How to effectively parse text files with Java Stre

2020-07-25 23:11发布

问题:

I understand how to get specific data from a file with Java 8 Streams. For example if we need to get Loaded packages from a file like this

2015-01-06 11:33:03 b.s.d.task [INFO] Emitting: eVentToRequestsBolt __ack_ack 
2015-01-06 11:33:03 c.s.p.d.PackagesProvider [INFO] ===---> Loaded package com.foo.bar
2015-01-06 11:33:04 b.s.d.executor [INFO] Processing received message source: eventToManageBolt:2, stream: __ack_ack, id: {}, [-6722594615019711369 -1335723027906100557]
2015-01-06 11:33:04 c.s.p.d.PackagesProvider [INFO] ===---> Loaded package co.il.boo
2015-01-06 11:33:04 c.s.p.d.PackagesProvider [INFO] ===---> Loaded package dot.org.biz

we can do

List<String> packageList = Files.lines(Paths.get(args[1])).filter(line -> line.contains("===---> Loaded package"))
        .map(line -> line.split(" "))
        .map(arr -> arr[arr.length - 1]).collect(Collectors.toList());

I took (and slightly modified) the code from Parsing File Example.

But what if we also need to get all the dates (and times) for Emitting: events from the same log file? How we can do this within working with the same Stream?

I can only imagine using collect(groupingBy(...)) which groups lines with Loaded packages and lines with Emitting: before parsing and then parse each group (a map entry) separately. But that would create a map with all the raw data from log file which is very memory consuming.

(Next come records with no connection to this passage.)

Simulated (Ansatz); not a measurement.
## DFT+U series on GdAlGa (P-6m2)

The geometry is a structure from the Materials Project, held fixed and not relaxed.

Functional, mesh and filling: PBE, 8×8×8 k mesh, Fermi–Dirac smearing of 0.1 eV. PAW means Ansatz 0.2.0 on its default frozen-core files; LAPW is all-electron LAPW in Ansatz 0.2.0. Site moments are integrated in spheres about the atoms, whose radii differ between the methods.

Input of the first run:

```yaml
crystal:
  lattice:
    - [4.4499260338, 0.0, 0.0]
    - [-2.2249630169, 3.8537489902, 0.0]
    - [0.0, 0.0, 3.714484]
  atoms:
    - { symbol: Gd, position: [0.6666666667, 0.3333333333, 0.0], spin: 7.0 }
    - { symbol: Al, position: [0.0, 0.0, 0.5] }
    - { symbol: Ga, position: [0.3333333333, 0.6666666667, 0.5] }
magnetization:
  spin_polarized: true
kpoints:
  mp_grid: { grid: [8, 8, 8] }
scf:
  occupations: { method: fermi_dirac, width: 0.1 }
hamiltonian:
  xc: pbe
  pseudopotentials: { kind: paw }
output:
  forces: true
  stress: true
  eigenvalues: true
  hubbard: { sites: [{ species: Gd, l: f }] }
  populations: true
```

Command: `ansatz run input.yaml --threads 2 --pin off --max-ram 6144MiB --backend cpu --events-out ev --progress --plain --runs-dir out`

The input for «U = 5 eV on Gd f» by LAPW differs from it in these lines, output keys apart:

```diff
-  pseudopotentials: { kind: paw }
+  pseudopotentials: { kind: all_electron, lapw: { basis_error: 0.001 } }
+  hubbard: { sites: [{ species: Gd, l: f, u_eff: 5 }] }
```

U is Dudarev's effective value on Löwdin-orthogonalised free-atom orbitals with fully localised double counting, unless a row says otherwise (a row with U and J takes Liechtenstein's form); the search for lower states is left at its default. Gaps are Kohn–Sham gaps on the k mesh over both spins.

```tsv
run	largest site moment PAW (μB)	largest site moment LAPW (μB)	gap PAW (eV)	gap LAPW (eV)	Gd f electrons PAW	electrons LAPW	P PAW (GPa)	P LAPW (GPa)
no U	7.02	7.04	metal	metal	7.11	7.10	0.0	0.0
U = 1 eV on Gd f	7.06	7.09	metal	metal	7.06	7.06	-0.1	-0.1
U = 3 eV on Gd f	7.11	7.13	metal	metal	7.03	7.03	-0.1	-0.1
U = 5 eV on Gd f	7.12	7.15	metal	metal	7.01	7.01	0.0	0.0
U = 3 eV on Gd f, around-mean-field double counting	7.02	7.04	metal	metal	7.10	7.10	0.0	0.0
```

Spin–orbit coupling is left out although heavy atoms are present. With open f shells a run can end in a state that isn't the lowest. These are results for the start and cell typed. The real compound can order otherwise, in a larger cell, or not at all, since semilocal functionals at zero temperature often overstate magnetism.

Is there a similar way to effectively extract multiple types of data from Java 8 Streams?

回答1:

You may solve it without defining new collectors and using third-party libraries in more imperative style. First you need to define a class which represents the parsing result. It should have two methods to accept an input line and combine with existing partial result:

class Data {
    List<String> packageDates = new ArrayList<>();
    List<String> emittingDates = new ArrayList<>();

    // Consume single input line
    void accept(String line) {
        if(line.contains("===---> Loaded package"))
            packageDates.add(line.substring(0, "XXXX-XX-XX".length()));
        if(line.contains("Emitting"))
            packageDates.add(line.substring(0, "XXXX-XX-XX XX:XX:XX".length()));
    }

    // Combine two partial results
    void combine(Data other) {
        packageDates.addAll(other.packageDates);
        emittingDates.addAll(other.emittingDates);
    }
}

Now you can collect in quite straightforward way:

Data result = Files.lines(Paths.get(args[1]))
    .collect(Data::new, Data::accept, Data::combine);


回答2:

You may use pairing collector which I wrote in this answer and which is available in my StreamEx library. For your concrete problem you will also need a filtering collector which is available in JDK-9 early access builds and also in my StreamEx library. If you don't like using third-party library, you may copy it from this answer.

Also you will need to store everything into some data structure. I declared the Data class for this purpose:

class Data {
    List<String> packageDates;
    List<String> emittingDates;

    public Data(List<String> packageDates, List<String> emittingDates) {
        this.packageDates = packageDates;
        this.emittingDates = emittingDates;
    }
}

Putting everything together you can define a parsingCollector:

Collector<String, ?, List<String>> packageDatesCollector = 
    filtering(line -> line.contains("===---> Loaded package"),
        mapping(line -> line.substring(0, "XXXX-XX-XX".length()), toList()));

Collector<String, ?, List<String>> emittingDatesCollector = 
    filtering(line -> line.contains("Emitting"),
        mapping(line -> line.substring(0, "XXXX-XX-XX XX:XX:XX".length()), toList()));

Collector<String, ?, Data> parsingCollector = pairing(
    packageDatesCollector, emittingDatesCollector, Data::new);

And use it like this:

Data data = Files.lines(Paths.get(args[1])).collect(parsingCollector);